It must be stressed that any native title in respect of the leased land is suspended but not extinguished.
It is important to mention that there is provision for the five-year leases to be terminated early.
If the Northern Territory Emergency Response Taskforce reports that a community no longer requires intensive Commonwealth oversight, then the Minister can decide that the lease over the community should end.
The Australian Government looks forward to working with the land councils of the Northern Territory in the implementation of this important measure.
The bill also provides for the Australian Government to exercise the powers of the Northern Territory Government to forfeit or resume certain leases, known as ‘town camps’, during the five year period of the emergency response.
Improved living conditions in the town camps are important to the success of the emergency response.
The poor living conditions in these camps have made many of them places of despair and tragedy. Alice Springs has been described as the murder capital of Australia.
It is Australian Government policy that these camps should be treated as normal suburbs. They should have the same infrastructure and level of services that all other Australians expect. Second best is no longer good enough.
We will not accept that the major urban centres in the Northern Territory continue for another 30 years to be fringed by ghettos where Indigenous people receive second or third class local government services.
The Northern Territory Government has announced that it will not resume or forfeit the town camp leases. It has again walked away from its responsibilities for the Indigenous citizens of the Territory. That is why this bill provides for the Howard government to do what the Northern Territory Government has shamefully refused to do.
When land tenure is settled, the Howard government will begin the process of improving housing and infrastructure dramatically.
The bill also provides an option for the government to make a long term investment beyond the period of the emergency response in improving town camps and, if necessary, the Commonwealth can acquire freehold title over town camp areas.
If the government acquires town camp property, then compensation required by the Constitution will be paid. Native title will not be extinguished.
The government has been in negotiations with the Alice Springs town camps for some time, and we remain hopeful that they will agree to sublease the housing areas of their land to the Northern Territory for 99 years to be run as normal public housing. Negotiations currently underway in Tennant Creek are very promising.
The bill also provides for regulations to remove listed town camp land.
This will enable town camp leases to be exempted from Commonwealth action to forfeit the leases, or resume or acquire the land, where the association subleases all, or a substantial part, of its lease for 99 years.
Government Business Managers
This bill contributes significantly to improving the way communities are governed, by providing appropriate powers to support the appointment of Government Business Managers, who will manage government activities and assets in the selected communities.
Government Business Managers will work with local people to help things run smoothly, implement the emergency measures and ensure government services are delivered effectively. Local people will be able to talk to the Australian Government direct.

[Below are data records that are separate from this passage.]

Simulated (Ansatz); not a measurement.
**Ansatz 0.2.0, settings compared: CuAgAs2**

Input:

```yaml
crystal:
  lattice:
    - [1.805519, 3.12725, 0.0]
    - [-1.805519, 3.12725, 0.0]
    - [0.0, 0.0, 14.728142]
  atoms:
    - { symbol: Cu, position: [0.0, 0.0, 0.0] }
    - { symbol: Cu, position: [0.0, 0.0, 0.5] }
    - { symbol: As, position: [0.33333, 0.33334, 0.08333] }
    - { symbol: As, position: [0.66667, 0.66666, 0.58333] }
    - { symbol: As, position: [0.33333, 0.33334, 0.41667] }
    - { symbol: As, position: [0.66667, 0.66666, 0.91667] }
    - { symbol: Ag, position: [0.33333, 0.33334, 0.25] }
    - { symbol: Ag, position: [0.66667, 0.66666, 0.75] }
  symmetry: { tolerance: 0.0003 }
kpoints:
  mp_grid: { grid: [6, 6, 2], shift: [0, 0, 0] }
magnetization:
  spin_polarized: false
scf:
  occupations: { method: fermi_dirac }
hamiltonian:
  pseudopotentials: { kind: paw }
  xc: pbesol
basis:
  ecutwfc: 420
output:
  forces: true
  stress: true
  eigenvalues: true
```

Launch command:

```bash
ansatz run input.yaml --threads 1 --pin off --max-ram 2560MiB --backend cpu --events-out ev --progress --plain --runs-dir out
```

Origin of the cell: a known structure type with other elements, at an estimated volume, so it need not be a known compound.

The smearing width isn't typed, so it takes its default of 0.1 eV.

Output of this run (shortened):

Powers introduced to support their role include powers:
- to terminate or vary Commonwealth funding agreements;
- to give directions on the carrying out of government-funded services and the use of assets to provide those services;
- to give an authorised person a position as a non-voting observer on bodies carrying out functions or services; and
- to place certain bodies in external administration for failures relating to the provision of government-funded services.
Government Business Managers will work cooperatively with communities and existing organisations within these communities, as well as the Northern Territory Government.
It must be stressed that powers in the legislation for Government Business Managers will only be exercised as a last resort in situations where normal processes of discussion and negotiation have failed, or where community organisations are unable, or unwilling, to make the changes that are needed.
These are serious and important powers and will only be delegated to senior Departmental officers or held by the Minister.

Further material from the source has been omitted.